One of the things that I'm trying really hard not to do is have a fatal overdose of cream and butter based sauces. It's really hard, but I am determined not to get sick of French food.
In previous, shorter visits, I've gotten too excited about a list of places that I had to try. Duck with blue cheese and steak with bordeaulaise and delicate pike dumplings in a cream sauce. It's all so good, but no one can eat like that for long without either having to buy a seatbelt extender for the plane ride home or perhaps getting gout. I always find I can take it for a few days, and then I get the craving for a spicy curry, a vegetable stirfry, just something with a bit more spice and, sigh, less butter. It's maddening.
So we've been quiet on the French food scene knowing that it will be available to us for a long while now, and maybe we should limit it to once a week or something. I don't have a full kitchen yet, but I've been making salads and simple dishes to go with the really good bread I get every day. Nice and light and a good way to try all the interesting produce, but eating at home isn't the most exciting way to experience the city.
The first time I got a craving for noodles was impulsive. There's a pretty big block of Japanese places nearby, and I picked a random one based on the fact that it looked clean and it wasn't too crowded.
Big mistake.
I got shrimp Udon, but there was something really weird about it. The fact that it was topped with a pancake of fries that were quickly sopping up the broth and becoming really unappealing and sad should have clued me in that perhaps this isn't the best place to get my noodle fix. It's really hard to move from New York, with it's abundance of really excellent ethnic food, to a place that seems to take them seriously at all. Kind of depressing.
No worries though...the internet saves the day. We found a great little Vietnamese place in the Latin Quarter called Bonjour Vietnam.
Really nice noodles that I don't have to gripe about how much I miss my haunts in NYC. Which I do. Just not as much now.

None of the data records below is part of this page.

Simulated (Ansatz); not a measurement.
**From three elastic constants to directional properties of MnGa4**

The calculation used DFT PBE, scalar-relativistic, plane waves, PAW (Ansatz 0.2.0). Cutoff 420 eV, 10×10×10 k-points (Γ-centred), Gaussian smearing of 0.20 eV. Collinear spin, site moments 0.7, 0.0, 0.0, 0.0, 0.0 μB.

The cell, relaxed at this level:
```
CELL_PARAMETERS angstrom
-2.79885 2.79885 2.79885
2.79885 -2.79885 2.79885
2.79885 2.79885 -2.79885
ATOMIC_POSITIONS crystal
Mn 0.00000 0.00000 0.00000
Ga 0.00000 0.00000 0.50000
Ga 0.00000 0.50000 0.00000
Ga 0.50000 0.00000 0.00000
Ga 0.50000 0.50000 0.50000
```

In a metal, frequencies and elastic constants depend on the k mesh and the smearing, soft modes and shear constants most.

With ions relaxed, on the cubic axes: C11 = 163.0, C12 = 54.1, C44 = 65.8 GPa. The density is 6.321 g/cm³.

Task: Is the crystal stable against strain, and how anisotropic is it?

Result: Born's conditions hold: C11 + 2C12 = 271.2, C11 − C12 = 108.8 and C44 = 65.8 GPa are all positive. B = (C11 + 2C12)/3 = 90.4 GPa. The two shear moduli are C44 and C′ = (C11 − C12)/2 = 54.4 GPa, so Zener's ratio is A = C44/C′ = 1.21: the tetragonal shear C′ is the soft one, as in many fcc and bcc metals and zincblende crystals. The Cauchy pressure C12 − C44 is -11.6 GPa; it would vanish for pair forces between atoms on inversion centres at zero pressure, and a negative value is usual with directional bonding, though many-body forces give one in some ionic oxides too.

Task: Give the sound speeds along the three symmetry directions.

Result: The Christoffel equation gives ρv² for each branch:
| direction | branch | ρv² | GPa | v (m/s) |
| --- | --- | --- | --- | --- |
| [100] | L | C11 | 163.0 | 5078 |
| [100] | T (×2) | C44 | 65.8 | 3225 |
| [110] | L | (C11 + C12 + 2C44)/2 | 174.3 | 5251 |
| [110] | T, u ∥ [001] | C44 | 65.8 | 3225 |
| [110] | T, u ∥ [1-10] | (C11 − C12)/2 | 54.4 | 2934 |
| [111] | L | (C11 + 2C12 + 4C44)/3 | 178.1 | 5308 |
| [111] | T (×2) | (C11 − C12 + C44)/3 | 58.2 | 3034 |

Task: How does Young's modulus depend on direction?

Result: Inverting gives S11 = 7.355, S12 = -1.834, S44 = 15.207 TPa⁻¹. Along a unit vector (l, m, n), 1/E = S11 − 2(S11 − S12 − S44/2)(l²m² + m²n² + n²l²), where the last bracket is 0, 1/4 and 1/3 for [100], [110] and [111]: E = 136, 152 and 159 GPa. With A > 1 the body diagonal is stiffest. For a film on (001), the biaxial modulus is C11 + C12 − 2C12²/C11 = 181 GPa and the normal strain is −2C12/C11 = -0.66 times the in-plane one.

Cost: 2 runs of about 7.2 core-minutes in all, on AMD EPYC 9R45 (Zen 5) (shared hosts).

They had imitation Sriracha, but I won't hold that against them. I haven't seen the real-deal hot sauce at all here, but I'm pretty good at searching these things out.
It was exactly what we needed as we had been holding out hope that we would find a good place for Asian food since we first conceived of moving here. It was like a big bowl of anti-anxiety noodles, with a good clear broth and veggies and a few slices of beef on top. Nom.
It's the perfect anecdote to all the good French food that we are about to eat.